If that passage seems as vivid and intriguing to you as it does to me, there’s plenty more where that came from.
I often think of John Steinbeck’s dedication to East of Eden, addressed to his longtime editor, Pascal “Pat” Covici. Just one reading of that dedication, more than thirty years ago, engraved one phrase on my memory: Steinbeck had carved a wooden box to hold the typescript of the novel—his intended masterwork, and often acknowledged as such—when he presented it to Covici. About that box he wrote, “Nearly everything I have is in it, and it is not full.”
The Amazing Adventures of Kavalier & Clay is that kind of novel—Michael Chabon gives his heart to his characters, and his mind to his story, and in the process, gives the reader everything he has.
The Lacuna (2009), Barbara Kingsolver
Barbara Kingsolver’s reputation was made with a sprawling novel called The Poisonwood Bible (1998), which first attracted my interest because of its African setting. Admiring that book, I went on to read all of her fiction and non-fiction. From her first fine novel, a song of the Southwest, The Bean Trees, to a rich and rewarding collection of nature essays, High Tide in Tucson, I enjoyed them all, but I was especially enraptured with Prodigal Summer (2000)—another one of those books that I truly, simply loved. I remember well the experience of reading it, on tropical mornings at a resort in Bahía, Brazil, with my wife, Carrie, after the band’s 2002 tour down there. Its texture felt as luxuriant as the rainforest and palm-fringed shore before me, and, like a tropical holiday, its ending came too soon. However, like the memory of that holiday, the warmth, sensuality, and tenderness of Prodigal Summer live on in my life.

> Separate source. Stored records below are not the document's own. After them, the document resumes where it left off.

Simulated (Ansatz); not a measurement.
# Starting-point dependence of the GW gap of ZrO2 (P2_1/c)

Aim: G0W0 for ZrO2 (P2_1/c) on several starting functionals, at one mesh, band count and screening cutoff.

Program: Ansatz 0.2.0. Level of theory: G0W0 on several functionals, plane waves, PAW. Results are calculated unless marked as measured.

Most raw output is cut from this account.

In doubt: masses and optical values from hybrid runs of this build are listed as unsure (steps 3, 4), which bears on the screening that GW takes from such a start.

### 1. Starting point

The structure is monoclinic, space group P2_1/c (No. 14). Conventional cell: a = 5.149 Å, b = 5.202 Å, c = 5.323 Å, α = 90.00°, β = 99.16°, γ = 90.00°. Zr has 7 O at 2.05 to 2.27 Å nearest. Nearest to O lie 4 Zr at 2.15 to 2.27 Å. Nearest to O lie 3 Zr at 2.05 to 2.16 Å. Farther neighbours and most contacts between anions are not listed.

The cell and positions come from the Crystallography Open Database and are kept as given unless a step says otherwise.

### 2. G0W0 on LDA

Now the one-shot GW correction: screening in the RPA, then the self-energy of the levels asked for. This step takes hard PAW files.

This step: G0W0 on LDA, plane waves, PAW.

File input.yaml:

One extra-literary achievement of Barbara Kingsolver’s I particularly admire is that she is a founding member of an ad-hoc rock band with Stephen King, Dave Barry, Matt Groening, Amy Tan, and a changing cast of other authors. They perform at literary festivals, and call themselves the Rock Bottom Remainders (unsold books are “remaindered” at low, low prices). Sometimes musicians try to be writers . . . ahem . . . or comedians . . . but it is rare for an author to truly, actually “rock.”
Except in words, of course, and The Lacuna achieves a new level of excellence for Barbara Kingsolver. She is following that most admirable arc of an artist—getting better with every piece of work.
The story somewhat overlaps the time period and international events of Kavalier & Clay—from the 1930s, though in Mexico City rather than Prague and New York, into the 1940s and ’50s, and includes some of the same themes of sexual ambiguity and postwar paranoia victimizing people who are entirely innocent of any wrongdoing.
The rendering of Mexico and its people is a triumph of research and affection, especially for an outsider—only comparable to Malcolm Lowry’s Under the Volcano, Graham Greene’s The Power and the Glory, and D. H. Lawrence’s The Plumed Serpent. That last novel is not much admired, from what I can tell, but it made a strong impression on me. A comment made by Lawrence’s wife, Frieda, captures what I mean by writers giving: “All of Lawrence is in that book. Two years he spent writing it, one winter in Chapala, and the next winter in Oaxaca.”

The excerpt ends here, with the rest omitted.